Sounds like trouble!
I was not going to try the Skrewball, and i’m generally a mind expanded kind of guy.
Doncook may have convinced me to try it anyway!
What are people’s thoughts on David webbs new book, “the great taking?”
First I’ve heard of it.
I admit that I was reading the conversation a bit confused thinking , hasn’t Fireball been a drink made with Canadian whiskey for a long time. So I of course googled it and yes I was correct, and hadn’t just lost my mind from drinking one too many in my Uni years up hear in Canada Land. I see know that some smart cookies took it on to Dragons Den as a drink to sell at 33 and 46 proof malt called Cinnamon Malt ( so non whiskey, wine and alcohol coolers) along with the traditional Fireball Whiskey that they brand named…and that way they could market not just to liquor stores here in Canada, but to Grocery and corner stores etc , and expand to U.S…which they have done apparently very successfully.
Hopefully I got the majority of that story correct, guessing the majority of you knew it already anyway. I guess I just never payed attention because the name was already familiar!!

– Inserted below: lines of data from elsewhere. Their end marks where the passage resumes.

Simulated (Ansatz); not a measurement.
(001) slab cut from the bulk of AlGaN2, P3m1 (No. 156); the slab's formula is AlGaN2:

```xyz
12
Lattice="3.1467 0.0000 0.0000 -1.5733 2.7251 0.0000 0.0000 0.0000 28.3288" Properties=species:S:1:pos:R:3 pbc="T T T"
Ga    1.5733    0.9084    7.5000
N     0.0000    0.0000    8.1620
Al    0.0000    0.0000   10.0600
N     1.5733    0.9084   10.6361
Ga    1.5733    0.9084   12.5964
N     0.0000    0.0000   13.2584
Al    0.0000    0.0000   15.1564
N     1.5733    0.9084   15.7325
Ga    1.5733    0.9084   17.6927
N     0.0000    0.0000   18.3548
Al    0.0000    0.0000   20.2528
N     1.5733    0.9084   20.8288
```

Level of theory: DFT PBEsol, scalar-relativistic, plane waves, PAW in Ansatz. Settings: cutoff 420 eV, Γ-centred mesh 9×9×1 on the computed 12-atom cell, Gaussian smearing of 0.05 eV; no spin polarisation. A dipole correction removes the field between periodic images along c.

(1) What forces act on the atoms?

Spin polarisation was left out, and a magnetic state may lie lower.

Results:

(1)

So do each of these companies for Screwball, and Fireball have stock tickers, we should follow? Any interest in one of them being acquired by a larger corporation do you think?
Hey ww, always my question too. I won’t/don’t drink the stuff, but if enough people do . . .
Fireball is owned by Sazerac, which started life as a French cognac company, leading to the Sazerac cocktail that became famous in New Oleans, but is now maybe the most ambitious bourbon/rye producer in Louisville. They also make Canadian whisky, in Montreal I think, and I think Fireball was originally developed using Canadian whiskey but is made in a lot of different distilleries now. They’re privately held, and the Sazerac company owns a bunch of other liquor brands, too.
Re you comment by Buffett “You can’t make a good deal with a bad person ” – Amen, words to live by. I have noted in a number of places that you can NOT afford to own stocks if you don’t trust management. Owning a stock IS entrusting management to act in your behalf. . . . . One of the basic question I ask myself on any/every stock own.
Travis, totally agree with your assessment of R-P. Incredible luxury business, family long termed focus. And there ultra high products have natural moats because they must be produced in Scotland or France and they have limited supply due to raw materials.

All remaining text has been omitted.